The JLL analysis further highlighted that multinational corporations must understand regional disparities in office fit-out costs to inform strategic planning.
Regionally, North America commands the highest office fit-out premium, with an average cost of 3,070 per sq. meter, well above the global average of 1,830 per sq. meter.
In Latin America, the average cost is 1,790, while in Europe, the Middle East, and Africa, the average price is 1,970. The Asia Pacific region offers the lowest average fit-out cost at $1,460.
Significant variations in office fit-out costs also exist between major urban areas. US cities lead the top 20 municipalities with the highest office fit-out costs, alongside prominent locations like Vancouver, Tokyo, London, and Dubai.
Fast-growing cities in India, South Africa, Vietnam, and China offer some of the lowest fit-out costs despite the fact they are seeing rapid construction growth and an evolving cost landscape.
Macro-economic impacts
The JLL report further sheds light on how, in the markets evaluated, increases in fit-out costs over the past 12 months were primarily driven by inflation, rising material costs, and currency fluctuations.
Additionally, 75 percent of the markets saw a rise in raw material prices, while 50 percent experienced labor shortages that contributed to higher construction costs.

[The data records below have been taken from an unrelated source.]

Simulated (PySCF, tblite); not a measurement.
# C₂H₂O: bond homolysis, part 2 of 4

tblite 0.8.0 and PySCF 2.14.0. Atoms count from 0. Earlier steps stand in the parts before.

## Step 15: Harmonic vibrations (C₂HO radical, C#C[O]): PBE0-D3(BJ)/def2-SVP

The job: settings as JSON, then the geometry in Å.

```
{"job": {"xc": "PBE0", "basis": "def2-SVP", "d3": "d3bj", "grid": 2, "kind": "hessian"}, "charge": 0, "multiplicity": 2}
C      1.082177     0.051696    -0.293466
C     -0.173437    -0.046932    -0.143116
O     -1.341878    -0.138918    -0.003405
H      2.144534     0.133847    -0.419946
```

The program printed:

“Organizations need to factor in these potential cost factors throughout global construction when developing their fit-out budgets,” the JLL statement said.
It added that builder works or construction account for the largest component of fit-out costs — 37 percent — in all regions except Latin America.
These costs can be most susceptible to raw material prices and supply chain risks. Mechanical and electrical expenses account for the second-largest cost, varying from 20 percent to 45 percent.
Sustainability continues to fuel growing demand
The study by JLL explains that as interest in healthier, energy-efficient workspaces surges and supply struggles to meet demand, the need for sustainable fit-outs is growing.
According to the survey, 60 percent of markets have seen a rise in client inquiries for more sustainable fit-outs over the past year.
This aligns with recent JLL Future of Work research, which revealed that 66.66 percent of organizations worldwide plan to increase their investment in sustainability over the next five years.
“A large part of sustainable fit-out costs are dedicated to mechanical and electrical services, which, across all countries, were found to account for an average of 29 percent of total fit-out expenses, with some regions reporting 40-50 percent of costs,” the JLL report said.
“However, these upfront costs are often where the greatest long-term cost efficiencies can be found, as research has also shown that investing in upgrades to M&E services can save between 10 percent - 40 percent on operational energy costs, depending on the level of investment and upgrade,” it added.
Investing in energy-efficient components during fit-outs and consulting with sustainability experts early in the planning phase can help incorporate sustainability requirements and costs into decision-making, thereby minimizing the risk of late adjustments, the JLL statement justified.
Optimism for offices amid caution over potential challenges
Despite a positive outlook, office fit-out development faces several challenges.
That said, the report underlines a need for global firms to address local and regional issues such as labor shortages, talent acquisition, and material availability, as well as liquidity to ensure project success.
The report also suggests that economic and political uncertainty, particularly trade and tariff implications, continue to create instability.
Consequently, early planning for lease expirations and strategic investment in existing buildings is set to benefit both landlords and occupiers, helping to manage costs and navigate the tighter timeframes caused by hesitancy around investment.
“The global office sector faces a complex landscape of challenges and opportunities in 2025,” the Director of Research and Strategy at Work Dynamics Europe, the Middle East, and Africa, Ruth Hynes, said.
“As corporate clients grow and expand their footprints, we anticipate the office construction will remain active even amid market uncertainty, and encourage early, strategic planning to ensure the success of fit-out initiatives,” Hynes added.